Turkey and Sweet Potato Shepherd’s Pie
Ready in 45 minutes • Makes 6 servings
Cost Per Serving: $2!
1 1/2 lb sweet potatoes, cut into small cubes
1/4 cup Greek yogurt
1 tsp fresh rosemary, finely minced
Dash sea salt and black ground pepper
2 tsp olive oil
1/2 medium yellow onion, chopped
1 stalk celery, minced
1 lb leftover turkey breast or ground turkey breast meat
16-oz bag frozen mixed vegetables
1 tbsp fresh rosemary, minced
1 tbsp whole wheat pastry flour
Preheat oven to 400°F.
Steam the potatoes to soften, about 15 minutes. When done, mash or place in a food processor with the yogurt and rosemary. Potatoes should be stiff but creamy. Season to taste.
While potatoes are steaming, heat olive oil in a large skillet and sauté the onions and celery. Add turkey to brown. Add frozen vegetables and rosemary. Stir to heat through. Stir in flour until dissolved in the liquid from the meat and vegetables.
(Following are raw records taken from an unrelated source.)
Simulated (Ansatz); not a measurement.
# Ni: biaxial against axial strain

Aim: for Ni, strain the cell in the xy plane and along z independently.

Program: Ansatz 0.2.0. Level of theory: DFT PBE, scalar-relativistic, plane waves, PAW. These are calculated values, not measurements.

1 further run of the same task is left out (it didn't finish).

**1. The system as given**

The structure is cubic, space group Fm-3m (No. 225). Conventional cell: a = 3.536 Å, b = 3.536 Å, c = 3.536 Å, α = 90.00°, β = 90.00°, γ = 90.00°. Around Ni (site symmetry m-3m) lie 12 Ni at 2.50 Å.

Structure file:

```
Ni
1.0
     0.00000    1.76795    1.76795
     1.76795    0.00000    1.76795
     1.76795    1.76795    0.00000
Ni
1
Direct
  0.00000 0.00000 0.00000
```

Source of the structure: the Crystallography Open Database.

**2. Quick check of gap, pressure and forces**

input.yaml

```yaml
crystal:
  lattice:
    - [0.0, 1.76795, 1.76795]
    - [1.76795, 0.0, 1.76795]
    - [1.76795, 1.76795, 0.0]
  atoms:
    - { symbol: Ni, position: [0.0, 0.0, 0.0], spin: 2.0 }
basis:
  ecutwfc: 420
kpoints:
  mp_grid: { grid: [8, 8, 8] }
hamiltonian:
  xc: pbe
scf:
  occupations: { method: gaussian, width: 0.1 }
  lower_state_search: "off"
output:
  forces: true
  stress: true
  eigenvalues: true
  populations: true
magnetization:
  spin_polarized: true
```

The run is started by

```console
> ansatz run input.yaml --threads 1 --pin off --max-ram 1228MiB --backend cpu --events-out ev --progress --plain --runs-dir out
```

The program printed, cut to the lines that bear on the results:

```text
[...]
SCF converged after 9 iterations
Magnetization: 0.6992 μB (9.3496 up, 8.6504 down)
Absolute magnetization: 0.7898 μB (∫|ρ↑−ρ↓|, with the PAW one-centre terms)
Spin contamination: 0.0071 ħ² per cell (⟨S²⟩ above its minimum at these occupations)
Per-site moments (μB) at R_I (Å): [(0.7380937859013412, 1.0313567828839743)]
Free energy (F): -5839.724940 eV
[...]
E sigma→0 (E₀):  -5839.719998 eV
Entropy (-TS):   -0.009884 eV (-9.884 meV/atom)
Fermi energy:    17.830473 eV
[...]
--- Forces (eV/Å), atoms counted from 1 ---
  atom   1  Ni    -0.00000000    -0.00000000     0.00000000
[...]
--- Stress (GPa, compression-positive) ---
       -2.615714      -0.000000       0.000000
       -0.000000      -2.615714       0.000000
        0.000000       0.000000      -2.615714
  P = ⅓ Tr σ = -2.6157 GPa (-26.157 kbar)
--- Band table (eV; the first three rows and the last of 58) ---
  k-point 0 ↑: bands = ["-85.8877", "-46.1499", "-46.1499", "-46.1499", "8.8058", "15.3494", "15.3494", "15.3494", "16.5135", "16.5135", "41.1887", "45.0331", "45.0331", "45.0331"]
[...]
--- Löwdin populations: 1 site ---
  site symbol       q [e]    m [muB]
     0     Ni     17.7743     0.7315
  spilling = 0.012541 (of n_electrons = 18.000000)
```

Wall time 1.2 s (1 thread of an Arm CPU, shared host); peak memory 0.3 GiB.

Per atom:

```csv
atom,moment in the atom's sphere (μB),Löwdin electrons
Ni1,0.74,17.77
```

Pour meat mixture into a deep-dish pie pan or an 8"x8" casserole dish that has been lightly coated with oil or cooking spray. Spread potatoes over meat. Bake for 30 minutes or until the potatoes are slightly browned.
FIT FACT: Up to 60 percent more beta-carotene may be absorbed from the sweet potato when the meal contains some fats (from the olive oil). Antioxidants such as beta-carotene have been shown to help reduce the free radicals we are exposed to when we exercise.